Adversarial Robustness of Partitioned Quantum Classifiers

TL;DR

This paper investigates the adversarial robustness of partitioned quantum classifiers, analyzing how circuit cutting and teleportation techniques affect their vulnerability to adversarial attacks, with both theoretical and experimental insights.

Contribution

It introduces a study of adversarial robustness in partitioned quantum classifiers, linking perturbations to adversarial gates and providing theoretical and experimental analysis.

Findings

Perturbations in wire cutting and teleportation impact quantum classifier robustness.

A connection between adversarial perturbations and adversarial gates is established.

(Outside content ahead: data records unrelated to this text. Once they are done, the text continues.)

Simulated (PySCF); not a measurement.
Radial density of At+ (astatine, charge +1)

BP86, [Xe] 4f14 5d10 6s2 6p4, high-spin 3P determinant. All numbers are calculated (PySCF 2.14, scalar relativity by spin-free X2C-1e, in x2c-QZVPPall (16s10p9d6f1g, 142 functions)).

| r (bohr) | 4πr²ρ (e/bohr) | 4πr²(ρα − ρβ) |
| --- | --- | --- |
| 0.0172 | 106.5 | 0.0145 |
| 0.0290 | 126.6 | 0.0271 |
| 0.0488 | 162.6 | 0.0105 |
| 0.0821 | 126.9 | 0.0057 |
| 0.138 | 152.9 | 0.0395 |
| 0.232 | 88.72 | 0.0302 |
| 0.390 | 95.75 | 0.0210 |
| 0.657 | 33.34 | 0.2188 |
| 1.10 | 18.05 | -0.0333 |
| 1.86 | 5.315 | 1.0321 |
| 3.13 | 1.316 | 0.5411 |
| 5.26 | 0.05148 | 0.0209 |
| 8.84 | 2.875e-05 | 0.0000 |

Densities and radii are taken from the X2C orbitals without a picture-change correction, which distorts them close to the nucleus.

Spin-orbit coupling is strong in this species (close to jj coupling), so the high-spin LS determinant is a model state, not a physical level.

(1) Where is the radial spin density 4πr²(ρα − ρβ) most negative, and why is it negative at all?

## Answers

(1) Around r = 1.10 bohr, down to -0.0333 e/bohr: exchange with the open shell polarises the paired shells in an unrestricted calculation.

Both theoretical and experimental results demonstrate vulnerabilities and potential defenses.

Abstract

Adversarial robustness in quantum classifiers is a critical area of study, providing insights into their performance compared to classical models and uncovering potential advantages inherent to quantum machine learning. In the NISQ era of quantum computing, circuit cutting is a notable technique for simulating circuits that exceed the qubit limitations of current devices, enabling the distribution of a quantum circuit's execution across multiple quantum processing units through classical communication. In contrast, when quantum communication is available, teleportation-based methods can be used to support the distribution of the quantum circuit. We study the robustness of partitioned quantum classifiers to adversarial perturbations targeting wire cutting or quantum state teleportation and show a link between such perturbations and implementing adversarial gates within intermediate layers of a quantum classifier. We then proceed to study the latter problem from both a theoretical and experimental perspective.